The books our experts recommend show how grammar and punctuation can be made interesting. Writer and self-confessed “grammar geek” Mark Nichol chooses his best books on grammar and punctuation. He discusses the role of linguistic authorities and when it is right and wrong to get fussy about usage. Among his choices are Garner’s Modern English Usageby Bryan A. Garner, Spunk & Bite: A Writer’s Guide to Bold Contemporary Style by Arthur Plotnik and The Copyeditor’s Handbook: A Guide for Book Publishing and Corporate Communications by Amy Einsohn.

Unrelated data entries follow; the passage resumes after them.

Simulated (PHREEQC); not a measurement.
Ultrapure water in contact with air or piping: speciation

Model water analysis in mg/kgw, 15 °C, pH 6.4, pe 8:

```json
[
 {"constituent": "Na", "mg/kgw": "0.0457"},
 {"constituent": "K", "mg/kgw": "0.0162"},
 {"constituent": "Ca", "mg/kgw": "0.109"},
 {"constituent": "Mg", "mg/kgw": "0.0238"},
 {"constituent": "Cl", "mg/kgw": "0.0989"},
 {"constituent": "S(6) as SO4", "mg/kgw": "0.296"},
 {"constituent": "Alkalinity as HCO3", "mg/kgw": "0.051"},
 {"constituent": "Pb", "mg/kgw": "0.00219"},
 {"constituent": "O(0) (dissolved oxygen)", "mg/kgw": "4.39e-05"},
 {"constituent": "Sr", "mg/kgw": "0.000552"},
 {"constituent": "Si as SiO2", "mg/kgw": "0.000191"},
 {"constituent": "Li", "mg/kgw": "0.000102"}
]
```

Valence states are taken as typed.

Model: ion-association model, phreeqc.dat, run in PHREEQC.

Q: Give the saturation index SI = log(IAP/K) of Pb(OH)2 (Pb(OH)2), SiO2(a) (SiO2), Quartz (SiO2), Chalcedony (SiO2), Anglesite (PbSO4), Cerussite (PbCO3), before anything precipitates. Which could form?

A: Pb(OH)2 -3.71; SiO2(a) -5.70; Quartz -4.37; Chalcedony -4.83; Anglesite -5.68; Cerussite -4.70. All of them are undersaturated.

Jonathon Green, lexicographer and dictionary maker chooses his best books on slang, which he defines as “counter-language”, since “at its heart it’s down, it’s dirty, it’s grubby, it’s tart, it’s essentially subversive.” He adds that it’s very thematic, which produces a lot of synonyms: 1,500 for having sex, 1,000 each for penises and vaginas and 2,000 drunkard- and drink-related words. Among his choices are A Dictionary of Modern Slang, Cant and Vulgar Words by Jon Camden Hotten, which was a pioneering work in the 19th century and The Corner: a Year in the Life of an Inner-City Neighbourhood by David Simon and Edward Burns, an account of a West Baltimore family destroyed by drugs, heavily laced with the slang of that particular city and culture. He also chooses The F Word by Jesse Sheidlower, of which he says, “Everybody should look at this and see how lexicography should be done . . . it’s an amazing piece of scholarship.”
Grammar Books That Prove What They Preach, recommended by Lane Greene
Most grammar books say ‘do this, and that’s that.’ But who says? How do they know? Real rules are grounded in the facts of actual standard usage. Here are five grammar books that show their work, telling you not only what to do but why, and how they know. Accept nothing less.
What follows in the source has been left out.